“…for the most part it is the good which needs to be brought out, and we can easily find it and bring it out if we wish.” -Robert Speer
Imagine someone giving you the gift of a report of all of the news, video streaming, YouTube clips, books, and Bible passages that you turned to throughout the year. Would the results be what you wanted them to be? Did all of that content that you returned to again and again, facilitate the kind of life that you want to live?
Those are the questions that went through my mind when my son took my cell phone and showed me my Unwrapped Spotify results for the year. It was really interesting to find out the artists, the albums, and the style of music that I listened to most frequently throughout the year. But would I be as happy with a report about the other content I spent my time with?
“The Habit of Good Thinking” is one of my favorite chapters in Speer’s book. It surfaces a power that all of us have but few of us use. When I look back on the year I realize how much time I have spent watching and reading what others have decided is most important for me. As a result I have begun to think their thoughts after them. Speer urges us to creatively curate our own content so that we are we focusing on the things that will shape and mold us in a way that makesgoodhappen.
I am excited to share this chapter with you. I hope it inspires you as it has me.
So without further ado, here is Chapter 6: The Habit of Good Thinking.
I. The Goal of Good Thinking
What do you think about?
“He was an essentially pure-minded man,” said Edward Caird of his brother John Caird, the head of the University of Glasgow and one of the greatest speakers and scholars of his day, “to whom no one could speak of anything doubtful or equivocal.”1 He was a thinking man and he thought of good things, and his good thinking shaped his character and gave him a good defense against all that was unworthy and base. Such things stayed away from the man whose mind was always busy and always clean.
II. Ridding Ourselves of Bad Thoughts
What do you do to change what you think about?

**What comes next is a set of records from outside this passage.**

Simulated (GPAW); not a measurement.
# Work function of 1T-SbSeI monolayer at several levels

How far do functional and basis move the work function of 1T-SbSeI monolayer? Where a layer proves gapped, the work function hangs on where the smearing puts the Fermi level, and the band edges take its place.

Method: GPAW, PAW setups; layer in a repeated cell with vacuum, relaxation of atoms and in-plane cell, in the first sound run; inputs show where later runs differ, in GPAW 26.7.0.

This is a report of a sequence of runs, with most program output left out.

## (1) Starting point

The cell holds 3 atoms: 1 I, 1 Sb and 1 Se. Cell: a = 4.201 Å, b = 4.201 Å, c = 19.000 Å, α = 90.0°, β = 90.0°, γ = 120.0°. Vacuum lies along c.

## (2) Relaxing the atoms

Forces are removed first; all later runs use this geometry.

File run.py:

The habit of good thinking is one of the most necessary habits to acquire. We have to think. We can only choose what we will think about and how we will think, whether carefully and consecutively or in disorder and at random. What we think about is the first thing. “I do not know what to do,” said a student in one of our colleges. “My father is one of the best men and my grandfather was a noble man before him, and yet I have such bad thoughts in my mind. I am ashamed of them, and I want to get rid of them.” There is good hope that the boy who is ashamed of bad thoughts can get rid of them. If we despise them, and try to make it uncomfortable for them, they will soon go away of their own accord. And we can do this best, not by dwelling upon the wrong thoughts, but by refusing to dwell upon them, by turning the mind, instead, at once to good things. “Try thinking about Christ whenever a bad thought comes,” one friend advised another as they sat and talked under the trees on a hill overlooking a river in North Carolina. “Let me hear how the plan works after you have tried it.” In due time he had the simple answer: “I have tried it. It works.”
III. Collecting Good Thoughts
What does your collection of good thoughts include?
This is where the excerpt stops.